Duvo.ai has secured $15 million in seed funding to expand its AI-native automation platform that enables retail teams to automate operations across legacy systems, portals, and modern tools. The investment was led by Index Ventures, with participation from Credo Ventures, Northzone, and Puzzle Ventures, and several angel investors including Roy Reznik (co-founder of Wiz), David Singleton (former CTO of Stripe), Ajay Kavan (long time Amazon veteran), and Kieran Flanagan (former CMO of Zapier).
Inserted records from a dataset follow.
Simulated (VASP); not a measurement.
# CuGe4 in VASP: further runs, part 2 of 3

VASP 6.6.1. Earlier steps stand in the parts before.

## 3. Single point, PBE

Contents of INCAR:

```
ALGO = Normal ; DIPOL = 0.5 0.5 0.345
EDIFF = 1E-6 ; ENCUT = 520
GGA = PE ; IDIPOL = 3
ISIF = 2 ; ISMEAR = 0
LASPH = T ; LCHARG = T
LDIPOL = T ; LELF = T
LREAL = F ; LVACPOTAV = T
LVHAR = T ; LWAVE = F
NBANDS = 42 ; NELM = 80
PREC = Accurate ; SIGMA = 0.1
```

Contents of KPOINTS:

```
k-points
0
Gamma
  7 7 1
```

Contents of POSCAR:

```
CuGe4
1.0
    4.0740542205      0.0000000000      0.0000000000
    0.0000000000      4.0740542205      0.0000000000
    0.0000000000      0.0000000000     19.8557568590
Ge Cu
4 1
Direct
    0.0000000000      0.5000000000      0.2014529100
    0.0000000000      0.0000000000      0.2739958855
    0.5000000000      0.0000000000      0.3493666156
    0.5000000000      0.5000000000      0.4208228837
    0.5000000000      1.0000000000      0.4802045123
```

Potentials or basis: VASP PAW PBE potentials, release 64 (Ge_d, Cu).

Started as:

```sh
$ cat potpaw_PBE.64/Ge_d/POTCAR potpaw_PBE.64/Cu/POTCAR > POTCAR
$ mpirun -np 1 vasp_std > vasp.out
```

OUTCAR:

Industry-specific approach to AI automation
The company targets a persistent inefficiency in retail and consumer goods sectors, where staff often spend significant time manually transferring data between disparate systems. „Across the industry, millions of hours of bottom-up, exception-heavy work remain untouched because traditional IT automation takes years and cannot handle the messy reality of retail systems,” explains Tomas Čupr, Duvo’s CEO and co-founder, who previously founded European grocery unicorn Rohlik.
Duvo’s platform enables business users to create AI assistants using natural language instructions. These assistants then execute tasks across various systems including SAP, supplier portals, email, and spreadsheets. The company claims early deployments have achieved approximately 40% reduction in manual work across core retail processes, though these figures have not been independently verified.
One of their most important pitches is that Duvo’s technology is built specifically for retail operations. The platform includes governance features, audit trails, security protocols, and user management systems. It ships with pre-built AI assistants for common retail tasks such as margin reviews, promotion activation, supplier invoice reconciliation, and vendor onboarding.
AI-native automation platform built for business users, not IT
Duvo’s founding team brings substantial retail operations experience. Besides Čupr, the company’s leadership includes Marek Paris as CPTO and Martin Pecha as COO, both former Rohlik executives. This industry background appears central to their approach.
„Many AI companies are building horizontal tools and hoping to find vertical use cases,” notes Jan Hammer, partner at Index Ventures. „Duvo is doing the opposite – building specifically for the retail sector, drawing on their decades of experience in this highly complex and technologically underserved industry.”
The platform is designed to be accessible to non-technical staff.
„Commercial, supply chain and finance teams can create and improve assistants themselves, without waiting for large IT projects or specialist engineering support,” the company states. This approach contrasts with traditional enterprise software projects that often require significant IT resources and can take months or years to implement.
According to Duvo, retailers typically begin with one team or country, demonstrate value within weeks, and then expand the same automations to other markets without extensive IT projects. The company currently serves multi-billion-dollar retail and FMCG groups with six-figure annual contracts that are reportedly expanding.
Funding plans and market position
The $15 million investment will support Duvo’s hiring efforts and product expansion as it scales across the retail sector. The company currently employs 15 people and plans to grow its team across product, engineering, and go-to-market functions.
Beyond retail, Duvo aims to eventually expand into other verticals „where operational complexity demands resilient automation.”
In a LinkedIn post announcing the funding, the company positioned its technology as particularly relevant to retail’s current economic challenges: „The next decade in retail will be defined by cost transformation: retailers who truly rewire their cost base with AI – while elevating their people to higher-value work – will be structurally cheaper, and in retail, structurally cheaper usually wins.”
As competition intensifies in the AI automation space, Duvo’s industry-specific approach represents an alternative to general-purpose AI assistants. Whether its retail focus provides sufficient advantage against larger, better-funded competitors remains to be seen as the company deploys its new capital.